As the author of these lines prepares to review Richard de Sèze’s latest little book, Le rond de serviette est-il de droite, published by La Nouvelle Librairie, a doubt comes over her: does the napkin ring—le rond de serviette—exist beyond the borders of the douce France? Can it be found outside the kingdom of Clovis, Louis XIV, and Charles Trenet? Are the subtleties of the use of this object, generally made of wood or cloth, known abroad? Nothing is less certain.
The napkin ring provides a unique and rare service: it allows you, meal after meal, to keep the property of your napkin, and not to share its red wine or tomato sauce stains with the little brother’s or the grandmother’s, before the napkin is dirty enough to be washed—the supreme refinement of civilization. If the napkin ring is a totally French particularism, how can we share with an international readership, from Budapest to Dallas, the merits of this brilliant little essay, which pays a vibrant tribute to it, among other everyday things? The exercise is arduous, but we will nevertheless take the risk, as we believe this work deserves the attention of a wide audience.

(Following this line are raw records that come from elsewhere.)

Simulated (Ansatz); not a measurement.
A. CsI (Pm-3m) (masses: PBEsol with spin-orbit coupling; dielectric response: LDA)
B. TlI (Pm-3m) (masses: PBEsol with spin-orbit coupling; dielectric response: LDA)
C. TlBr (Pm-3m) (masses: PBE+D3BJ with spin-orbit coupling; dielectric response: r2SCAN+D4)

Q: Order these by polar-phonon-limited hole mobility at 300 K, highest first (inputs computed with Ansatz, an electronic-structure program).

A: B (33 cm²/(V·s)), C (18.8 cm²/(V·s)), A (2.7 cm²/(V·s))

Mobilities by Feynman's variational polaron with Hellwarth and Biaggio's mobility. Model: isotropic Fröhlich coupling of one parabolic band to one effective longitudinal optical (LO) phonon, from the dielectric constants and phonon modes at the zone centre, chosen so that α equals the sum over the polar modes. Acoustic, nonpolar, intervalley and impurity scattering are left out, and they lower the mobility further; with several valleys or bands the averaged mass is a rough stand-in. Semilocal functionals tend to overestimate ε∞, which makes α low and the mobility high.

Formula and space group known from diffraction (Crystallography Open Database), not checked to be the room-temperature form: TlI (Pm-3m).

In this essay, Richard de Sèze, an inspired columnist for the French magazines L’Incorrect, Valeurs actuelles, and Politique magazine, examines the painful question, not of how many angels can fit on the head of a pin, but of the political affiliation of everyday objects. At a time when ever more invasive wokism claims to tell us how to read, how to think, how to eat, how to love, or how to wash our clothes in accordance with the fastidious standards of political correctness, what is missing is a weapon, or better still, a compass to foil the traps that lie behind the apparently innocuous mug, bra, cooking mould, or kitchen mouse.
Far from being apolitical, some things are right-wing, some things are left-wing. Certain practices, certain manias, allow us to resist intelligently and to join the long cohort of our ancestors who understood before us where the essential was hidden. In the course of an apparently materialistic walk, which brings together the napkin ring, the roundabout on country roads, and the corkscrew in the kitchen, Richard de Sèze depicts an eternal and magnificent world—that of the true Right that we hold dear. An ideal made of frugality, simplicity, but also a taste for beautiful things that are cherished and passed on. A world where women are women, and men are men.
Feminine grace, totally insoluble in gender theory, is expressed in a pretty skirt that turns, twirls, and turns heads: “dresses that fly” are therefore right-wing. The taste for receiving—which is ultimately true attention to others—requires a love of beauty and detail. The mug is mismatched, made of thick, low-quality porcelain, is filled with vile freeze-dried coffee at the office, and is adorned with TV series heroes. It chooses the camp of excessive personalization against the harmony of the Limoges porcelain tea service: the mug is therefore left-wing.
Richard de Sèze’s brilliant and light pen swirls around the impressions of everyday life to give us a delicious panorama of things that pass and things that do not. Politics, perhaps, but above all poetry and humour are at stake.
When will there be a translation? That remains to be seen. One thing is certain: Le rond de serviette est-il de droite? is terribly French, but also formidably conservative, and as such has a rightful place in The European Conservative‘s recommendations.